From memory, that car allowed the traction control to be deactivated completely, so a new software update could be to blame.
Being all-wheel drive, the Levorg has none of these issues and its 197kW/350Nm 2.0-litre turbocharged boxer four fires it to 100km/h in 6.25sec and through the quarter mile in 14.48sec at 158.06km/h. The CVT ensures there’s zero fuss or drama, simply plant the foot and wait.
In reality, the two are almost identical in pace, recording very similar trap speeds and separated by just 0.03sec to 160km/h, but the Subaru’s traction gives it a crucial advantage against the clock.

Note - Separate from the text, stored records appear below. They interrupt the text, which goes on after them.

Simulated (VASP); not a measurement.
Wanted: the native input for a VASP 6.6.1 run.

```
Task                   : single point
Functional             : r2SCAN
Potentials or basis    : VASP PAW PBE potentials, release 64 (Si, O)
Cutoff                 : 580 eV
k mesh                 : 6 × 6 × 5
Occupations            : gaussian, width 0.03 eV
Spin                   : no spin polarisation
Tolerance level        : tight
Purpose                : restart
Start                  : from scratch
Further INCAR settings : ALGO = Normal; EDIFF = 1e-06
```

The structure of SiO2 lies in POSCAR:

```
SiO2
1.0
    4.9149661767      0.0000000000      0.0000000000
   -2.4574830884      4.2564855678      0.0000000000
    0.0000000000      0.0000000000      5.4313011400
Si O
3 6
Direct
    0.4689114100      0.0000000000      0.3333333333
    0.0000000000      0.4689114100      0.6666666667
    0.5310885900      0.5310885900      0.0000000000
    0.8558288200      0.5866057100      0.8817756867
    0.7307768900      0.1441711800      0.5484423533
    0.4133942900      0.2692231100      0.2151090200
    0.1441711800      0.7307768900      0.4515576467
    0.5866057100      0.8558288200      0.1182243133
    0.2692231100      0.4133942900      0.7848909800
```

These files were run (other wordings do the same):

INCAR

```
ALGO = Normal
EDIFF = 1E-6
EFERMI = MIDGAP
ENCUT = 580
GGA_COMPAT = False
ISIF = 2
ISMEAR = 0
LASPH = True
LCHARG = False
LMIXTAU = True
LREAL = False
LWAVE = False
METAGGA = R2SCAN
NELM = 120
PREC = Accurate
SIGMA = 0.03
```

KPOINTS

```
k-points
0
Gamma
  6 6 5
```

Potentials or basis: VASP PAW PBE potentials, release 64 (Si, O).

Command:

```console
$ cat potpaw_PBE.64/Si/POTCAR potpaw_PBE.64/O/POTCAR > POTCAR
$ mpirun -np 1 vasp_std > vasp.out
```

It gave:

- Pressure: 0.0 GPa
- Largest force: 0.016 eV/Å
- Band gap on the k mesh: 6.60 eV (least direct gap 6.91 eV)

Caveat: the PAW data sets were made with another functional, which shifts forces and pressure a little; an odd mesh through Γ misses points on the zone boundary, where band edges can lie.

Most enthusiasts instinctively, and rightly, recoil in horror at any mention of the word CVT, but the Levorg’s transmission isn’t the impediment to enjoyment you might expect. There’s a substantial hesitation from rest, however, unless you’re really trying to fire off the line it’s not a huge problem and the take-up is at least smooth.
Around town it’s well behaved and unobtrusive, while locked in manual mode the CVT offers eight ‘ratios’ that can be selected reasonably promptly via paddles on the steering wheel.
Unfortunately, the engine it’s attached to is quite uninspiring. We’re not fond of the FA20 engine in the WRX and its installation in the Levorg does nothing to change that view. The CVT disguises the somewhat lumpy power curve found in the manual WRX well and there’s plenty of power available, but while the engine will rev past its 6500rpm redline the strong focus on mid-range torque makes doing so largely redundant.
There’s also precious little in the way of aural character. The raucous boxer burble of old might not be appropriate in the more sensible Levorg, but the baleful whine emitted by the FA20 under heavy load discourages enthusiastic driving, suggesting it would rather you calmed down and stopped accelerating so hard. Effective, but not especially exciting, sums up the Levorg’s drivetrain.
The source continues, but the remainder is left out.